The Challenge >>> Find a common parent for list of nodes

For anyone who wants to practice in MXS and test your logic skills try:

Find a common parent for list of nodes

The goal is to find a node that closest parent for all nodes in the list (if there is any), and find the minimum hierarchical distance to this common parent.

examples:

1. there are two nodes and both are root nodes:
   no common parent (except max root)
2. there are two nodes and the second is a child of the first:
   the first is the common parent and minimum distance is 0
3. two nodes have the same parent:
   this parent is the common parent and distance for both is 1
   etc.

as you can guess for big scenes and lists of source nodes the fastest algorithm has to use minimum iterations.

so the best algorithm has to be fast and use minimum memory

I’m interested in the results because I have a lot of rigging tools like Select Opposite Limb, Mirror Pose and they all are based on finding a common parent.

I’m embarrassed to post this because I wrote it 8+ years ago, but it’s worked pretty solid over that time. I don’t count the number of ancestor because I didn’t need that.

For example, make a Biped select a bone and run.

(
	fn getMirroredNodeByName ThisNode =
	(
		local L = " L "
		local R = " R "
		local Lcheck
		
		local Lcheck = findString ThisNode.name " L "
		
		if Lcheck == undefined do
		(
			Lcheck = findString ThisNode.name " R "
			swap L R
		)
		
		if Lcheck == undefined then
		(
			ThisNode
		)
		else
		(
			getNodeByName (replace ThisNode.name Lcheck 3 R)
		)
	)


	fn getNonMirroredParent ThisNode =
	(
		CurrentNode = ThisNode
		MirrorNode = getMirroredNodeByName ThisNode

		while MirrorNode != CurrentNode do
		(
			CurrentNode = CurrentNode.Parent
			if currentNode == undefined do return undefined
			MirrorNode = getMirroredNodeByName CurrentNode
		)

		return CurrentNode
	)
	
	select (getNonMirroredParent $)
)

you code is for a special case.
we need it for more general …

like:

all fingers of one hand are children of the hand
all fingers are children of upper spine
legs are children of hip
legs, hands, and head are children of hip (or base, depends on your hierarchy solution)

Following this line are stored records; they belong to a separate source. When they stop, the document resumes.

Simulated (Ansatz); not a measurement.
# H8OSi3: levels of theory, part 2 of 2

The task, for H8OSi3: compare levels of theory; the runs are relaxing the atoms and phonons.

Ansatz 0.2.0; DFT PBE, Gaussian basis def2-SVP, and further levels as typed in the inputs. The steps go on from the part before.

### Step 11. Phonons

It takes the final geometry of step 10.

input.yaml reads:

Would you please explain a little more what you mean by “hierarchical distance”?

Some test scene would be just great to have.
I have another one, which can return common parent and the distance, but I don’t like the solution at all

fn GetCommonParent =
(
	local nodes = selection as array
	local n1_parents_handles = #{}
		
	for i=1 to nodes.count-1 do
	(
		local n1 = nodes[i]
				
		do 
		(
			h = getHandleByAnim n1
			n1_parents_handles[h] = true
			n1 = n1.parent
		)
		while n1 != undefined
		
		n1 = nodes[i]
		
		for j=i+1 to nodes.count do
		(
			local n2 = nodes[j]
			local n2_parents_handles = #{}
			
			do 
			(
				h = getHandleByAnim n2
				n2_parents_handles[h] = true
				n2 = n2.parent
			)
			while n2 != undefined
			
			n2 = nodes[j]
			
			common = n1_parents_handles * n2_parents_handles
			
			if common.isEmpty then 
			(
				return rootnode
			)
			else
			(
				n1_parents_handles *= n2_parents_handles
			)
			
		)
		
	)
			
	n1 = nodes[1]
	h = getHandleByAnim n1
	
	while n1_parents_handles[h] == false do
	(
		n1 = n1.parent		
		if n1 == undefined do return rootnode
			
		h = getHandleByAnim n1	
	)
	
	n1
	
)

it’s a distance of relation between parent and child…
if parent and child the same node the distance is 0
if a node is direct child of another node (parent) the distance is 1
if a node is a grand child of another node (grand-parent) the distance is 2
and etc.
if two nodes don’t have common parent the distance between them is -1

… deleted second time…
what a shame

Because there is no one who was interested this is just a code without comments:

test scene setup:

delete objects
gc()

nodes = 
(
	local num = 1000
	local nodes = for k=1 to num collect box()
	seed 0
	for k=1 to num*10 do try
	(
		nodes[random 1 num].parent = nodes[random 1 num]
	)
	catch()
	seed 3
	select (for k=1 to num/2 collect nodes[random 1 num])
	nodes
)

my solution:

fn getNodeParents node = 
(
	local parents = #()
	while (node != undefined) do 
	(
		insertitem node parents 1
		node = node.parent
	)
	parents
)
fn findCommonParent nodes first:on &dist:-1 &depth:0 = if nodes.count > 0 do
(	
	parents = getNodeParents nodes[1]
	dist = 0
	for k=2 to nodes.count while parents.count > 0 do
	(
		_parents = getNodeParents nodes[k]

		num = amin parents.count _parents.count
		
		n = 0
		for i = 1 to num while (_parents[i] == parents[i]) do n = i
		dist = if (n > 0) then (num - n) else -1; 

		parents.count = n
	)
	depth = parents.count-1
	
	if first then
	(
		if parents.count > 0 do parents[parents.count]
	)
	else parents
)

/*
(
	t0 = timestamp()
	h0 = heapfree

	cp = findCommonParent $ first:on dist:&d depth:&p

	format "time:% heap:%\n" (timestamp() - t0) (h0 - heapfree)
	format "\tcommon:% distance:% depth:%\n" cp d p
)
*/

Sapienti sat

PS. also there is a little bug in the solution… fix it yourself

@denisT Mine is only 2x or 3x slower than yours. So I’m getting better.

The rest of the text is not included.